Cite this article as: Mohammed Gambo M. & Adamu U. A. (2025). Semantic Sameness with Phonological Variation Between Some Kanuri and Dagaza Lexemes. Zamfara International Journal of Humanities, 3(1), 80-86. www.doi.org/10.36349/zamijoh.2025.v03i01.009
SEMANTIC SAMENESS WITH PHONOLOGICAL VARIATION BETWEEN
SOME KANURI AND DAGAZA LEXEMES
Mohammed Gambo
Usman Ali Adamu
Department of Languages and Linguistics,
University of Maiduguri, Maiduguri, Borno State, Nigeria
Abstract: Linguistics is a scientific
study dealing with the vocabularies and other properties of languages, which is
subdivided in to units that include phonology, morphology, syntax and
semantics. These units of linguistics are in most cases interwoven, in the sense
that they always operate together. This paper examines semantic sameness with
phonological variation in some Kanuri and Dagaza lexemes with the aim of
investigating their linguistic sameness and variation. The research was
conducted by extracting words that have similar pronunciation in both
languages, and analyzes the phonological properties of both languages and then
relate them to the semantic components of the extracted lexemes. The outcome of
the research revealed that, there are many lexemes with different pronunciation
pattern with the same semantic reference. This due to the fact that many
languages shared linguistic properties as a result of many factors such as
Linguistic contact, migration, natural disaster and many others. This phenomena
lead to borrowing of words between languages. It has been established that
Kanuri and Dagaza shared many linguistic properties because of their ancestral
origin.
1.0
Introduction
The Dagazza or Daza people historically lived
in northern Chad, north eastern Niger, and southern Libya. They are sometimes
called the "black nomads of the Sahara". They are distributed across
a large area in the central Sahara, as well as the north-central Sahel. They
are particularly found north of the Tibesti mountains, which in old Tebu means
"Rocky Mountains". The Daza people are found primarily in the Sahara
regions around the borders of southeast Libya, northeast Niger and northern
Chad. They consider themselves a warrior people. The Daza consist of numerous
clans, which include; the Alala, Anakaza, Choraga, Dazza, Djagada, Dogorda,
Donza, Gaeda, Kamaya, Kara, Ketcherda, Kokorda, Mourdiya, Nara, Wandja, Yirah
and many more. There are diaspora communities of several thousand of Daza
people living in Omdurman, Sudan and many part Arica.

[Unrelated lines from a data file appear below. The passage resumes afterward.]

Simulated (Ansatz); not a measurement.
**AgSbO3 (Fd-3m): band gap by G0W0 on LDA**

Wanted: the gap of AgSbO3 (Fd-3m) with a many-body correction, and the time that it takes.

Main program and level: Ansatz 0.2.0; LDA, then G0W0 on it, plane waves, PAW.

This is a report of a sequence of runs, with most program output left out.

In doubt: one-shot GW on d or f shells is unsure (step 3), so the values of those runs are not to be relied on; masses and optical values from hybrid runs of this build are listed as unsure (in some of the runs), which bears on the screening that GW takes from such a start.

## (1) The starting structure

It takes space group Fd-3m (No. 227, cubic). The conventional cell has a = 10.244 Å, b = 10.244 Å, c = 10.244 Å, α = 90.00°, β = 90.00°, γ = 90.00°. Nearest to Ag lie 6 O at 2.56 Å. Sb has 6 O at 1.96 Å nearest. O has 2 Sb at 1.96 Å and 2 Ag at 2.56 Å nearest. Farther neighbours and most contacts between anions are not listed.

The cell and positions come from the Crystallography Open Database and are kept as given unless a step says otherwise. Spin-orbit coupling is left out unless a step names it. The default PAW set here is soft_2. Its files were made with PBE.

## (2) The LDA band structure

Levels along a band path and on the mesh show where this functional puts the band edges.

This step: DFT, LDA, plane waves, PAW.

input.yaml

Kanuri (/kəˈnʊəri/) is a Saharan language
continuum of the Nilo–Saharan language, family spoken by the Kanuri and Kanembu
peoples in Nigeria, Niger, Chad and Cameroon, with approximate 9,700,000
speakers in Central Africa as well as by a diaspora community residing in Sudan.
Kanuri consist of two main dialects, Manga dialect and Yerwa dialect. It
belongs to the Western Saharan subphylum of Nilo-Saharan. Kanuri is the
language associated with the Kanem and Bornu empires that dominated the Lake
Chad region for a thousand years.
The kanuri and Dagazza languages shared many
linguistics aspect; such word order and tonal pattern. The basic word order of
Kanuri and Daza is subject–object–verb. It is typologically unusual in
simultaneously having postpositions and post-nominal modifiers. Kanuri has
three tones: high, low, and falling. It has an extensive system of consonantal
lenition; for example, sa- 'they' + -buma 'have eaten' → za-wuna 'they have
eaten'.
2.0
Literature Review
Lexicology is a branch of linguistics
concerned with the study of words as individual items, it deals with formal and
semantic aspects of words and their etymology and history.(Hoffer, 2002:11) in
other words. Lexicology is a part of linguistics dealing with the vocabulary of
a language and the properties of words as the main units of the language. It
also studies all kinds of semantic grouping and semantic relations: synonymy,
antonym, hyponymy, semantic fields, etc. Lexicology is concerned with dictionaries,
both with the processes of compilation and with the study of the finished
products. The latter is sometimes called “metalexicography” or “dictionary
research.” The distinction is also drawn by referring to the compilation of
dictionaries as “practical lexicography” and to the study of dictionaries as
“theoretical lexicography. Dictionaries come in many shapes and sizes, in many
forms and formats; and their study reflects their diversity. Which may be
either a particular type of dictionary (e.g., dictionaries for learners,
bilingual dictionaries, historical dictionaries, sign language dictionaries,
and slang dictionaries) or a particular facet of dictionary compilation (e.g.,
defining styles, usage notes, treatment of pronunciation). Lexicology has seen
wide-ranging and radical changes in the last couple of decades, as it has been
heavily influenced by the electronic reution, not only are most current
dictionaries now available in a digital version, many older dictionaries have
also been digitized and made accessible via the Internet. The goals or uses of
dictionary are not limited to the study of meanings only, it also includes the
etymology and transformational stages of words. To determine the origin of a
lexical item(s) the lexicographer must trace the origin of a word. Therefore,
borrowing is considered to be part of dictionary making because it enables the
lexicographer to trace and prove the etymology of a lexical item(s)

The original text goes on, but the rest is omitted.